[Dixielandjazz] Who is Grammy Winner Esperanza Spaulding?
Stephen G Barbone
barbonestreet at earthlink.net
Tue Feb 15 08:08:23 PST 2011
She won the Grammy for BEST NEW ARTIST, beating out Justin Bieber and
Drake. Perhaps not OKOM, and not limited to jazz, she is a jazz
musician. You go girl!!!
Cheers,
Steve Barbone
www.myspace.com/barbonestreetjazzband
Esperanza Spalding is a petite, precociously gifted 26-year-old
bassist. Ms. Spalding is also an artist, a bandleader, a vocalist and
a star attraction, if not always in that order.
Ms. Spalding won best new artist at the 53rd annual Grammy Awards in
February 2011. She was among the event's major surprises, and the
first jazz musician to receive the award in decades, if not ever. The
widely regarded favorites were Justin Bieber, the teen-pop
juggernaut, and Drake, the slyly melancholy hip-hop star.
Ms. Spalding, who is originally from Portland, Ore., is a charismatic
whirlwind proudly hailed, for some time, as some kind of vital
infusion for jazz. She taught herself to play the violin at age 4 and
joined the Chamber Music Society of Oregon a year later. At 16, she
switched to the double bass.
She arrived with great reserves of talent and composure, becoming, at
20, one of the youngest musicians hired to teach at the Berklee
College of Music, where she had just earned her degree. She released
an auspicious instrumental debut, “Junjo” on the Ayva label in
2006, and a vocal follow-up, “Esperanza,” on Heads Up International
in 2008. The album she released in 2010, also on Heads Up, was
“Chamber Music Society,” which presented her lissome, light-gauge
voice in a sparer light, framed by quietly sparkling arrangements.

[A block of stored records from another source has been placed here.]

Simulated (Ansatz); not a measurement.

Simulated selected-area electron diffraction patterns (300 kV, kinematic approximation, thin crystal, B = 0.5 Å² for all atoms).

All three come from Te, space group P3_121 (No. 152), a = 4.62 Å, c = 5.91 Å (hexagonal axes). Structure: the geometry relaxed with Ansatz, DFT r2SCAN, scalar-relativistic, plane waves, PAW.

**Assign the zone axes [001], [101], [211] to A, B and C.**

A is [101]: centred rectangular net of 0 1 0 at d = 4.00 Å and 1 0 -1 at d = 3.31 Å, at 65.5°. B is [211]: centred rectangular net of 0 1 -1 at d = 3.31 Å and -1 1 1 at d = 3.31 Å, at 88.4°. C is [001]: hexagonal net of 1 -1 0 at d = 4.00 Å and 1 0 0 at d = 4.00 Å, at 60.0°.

Ms. Spalding’s relevance has never really been rooted in her output
as a recording artist. As an authoritative upright bassist who also
nimbly sings, she has no exact peer or precedent: the particulars of
her talent are unique. And in the interval between “Esperanza” and
"Chamber Music Society," she has wowed David Letterman, appeared in a
Banana Republic ad campaign and performed by request at the White
House and theNobel Peace Prize ceremony. She was tapped by Prince for
a tribute at the BET Awards, and then as his opener at Madison Square
Garden.
Her success is only tangential to jazz, really, even though jazz
percolates through her music, along with Stevie Wonder-ish soul and
Brazilian pop and much else besides. Some of her most enthusiastic
admirers come from the more jazz-literate, bohemian wing of hip-hop.